Maybe that gave Angie the strength to believe in herself a little more: knowing that her friends would always have her back. Not long after that discussion, she started brainstorming ideas for her next steps in making her dreams come true. Of course, unforeseen circumstances happen, and these can ruin your plans. Plans that you work hard on; that you want to stand by; that make it seem like your goal is within reach. Quietly watching those plans be destroyed by a situation you have no control over can be hard, there's no doubt about that. Right when it seems like everything is going well, things can start to go wrong.
So you have to have a backup plan, no matter what. That's what Angie did: she made sure to have a plan A, B and C, just like her initials.
…Unfortunately for her, though, nothing went according to a single one of her plans. Voicing her dreams and ambitions to her friends went well, but it was a different story when it came to her caretaker: her grandfather. When she told him about her desire to study linguistics and etymology he only had one thing to say: that she should follow in her parents' footsteps and become a pilot instead. Xenophobia had been a bit of an issue for them since they decided to travel the world together on their plane, but the sights they had seen made up for a lot of that. You know, amazing waterfalls, melting ice caps and wild animals. Zebras and hyenas trying to board the plane?
That's the kind of life Angie's Grandpa Jonas wanted for her.
And so, that was her first (well, second, I suppose) obstacle: convincing good old grandpa that she should and could follow her dreams.
The question is this, and this alone: did she?
1273 words
- JollofRice123
-
Scratcher
500+ posts
Jori's SWC Writing Stuff
Daily; July 25th
Ever wanted to write like the showstopping and starstrucking @Stariqe? Jealous of @Alocasia's unbeleafable writing skills? Or maybe you want to learn how to cook up sweet creamy stories like @caramelize. Well, this bidaily is the one just for you! Everybody's got a distinct style, and we'll be playing a style swap. In the comments, post a writing piece that best represents your style (if you don't have a distinct style, pick your best or more recent piece). Then, claim somebody else's piece and try mimicking their style by writing a different 400 word piece. Pay close attention to sentence structures, perspectives, imagery, and characterization. Completing this bidaily will earn you 600 points! Sharing your writing is required. This is the first day of this bidaily!
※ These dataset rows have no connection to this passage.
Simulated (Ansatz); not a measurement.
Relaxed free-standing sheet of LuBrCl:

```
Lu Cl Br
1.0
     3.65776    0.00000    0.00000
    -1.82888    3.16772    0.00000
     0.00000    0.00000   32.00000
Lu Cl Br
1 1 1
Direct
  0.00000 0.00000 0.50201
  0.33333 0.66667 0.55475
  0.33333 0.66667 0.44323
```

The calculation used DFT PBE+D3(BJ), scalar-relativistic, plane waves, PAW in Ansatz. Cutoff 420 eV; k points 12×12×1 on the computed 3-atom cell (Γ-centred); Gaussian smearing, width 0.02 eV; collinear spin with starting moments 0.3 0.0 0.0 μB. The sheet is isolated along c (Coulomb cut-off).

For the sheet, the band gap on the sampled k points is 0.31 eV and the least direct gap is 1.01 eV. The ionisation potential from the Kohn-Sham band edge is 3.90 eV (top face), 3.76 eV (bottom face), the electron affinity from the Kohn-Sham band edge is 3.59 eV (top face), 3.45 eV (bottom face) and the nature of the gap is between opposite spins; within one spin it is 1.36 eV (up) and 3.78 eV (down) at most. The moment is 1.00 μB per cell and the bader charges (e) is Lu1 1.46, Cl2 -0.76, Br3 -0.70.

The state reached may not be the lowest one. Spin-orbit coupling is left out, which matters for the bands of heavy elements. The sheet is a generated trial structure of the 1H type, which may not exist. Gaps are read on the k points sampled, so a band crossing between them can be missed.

The example of my writing used by someone else (@*) was 'Cityscape'
I wrote in @Caesious' style, and attempted to write a continuation of the excerpt she provided (so I guess it's kinda like a fanfic XD) I tried to pay attention to as many things as possible — tense, vocabulary, paragraphing, sentence structure, punctuation etc — so I hope I was able to do her style justice! ʕ·ᴥ·ʔ
——————————————————————————————————
The Aftermath
Upon reflection, the chance to say goodbye to someone departing this world is essentially more of a formality than anything else. It has become a privilege most people expect to receive. Yet there are many who are subject to losing this opportunity. Through misfortune and circumstance, the opportunity to bid farewell to those we hold dear can slip through our fingers. I myself was one of those people who clung desperately to the expectation of having that chance. I had known from the moment my scream had pierced the air, really.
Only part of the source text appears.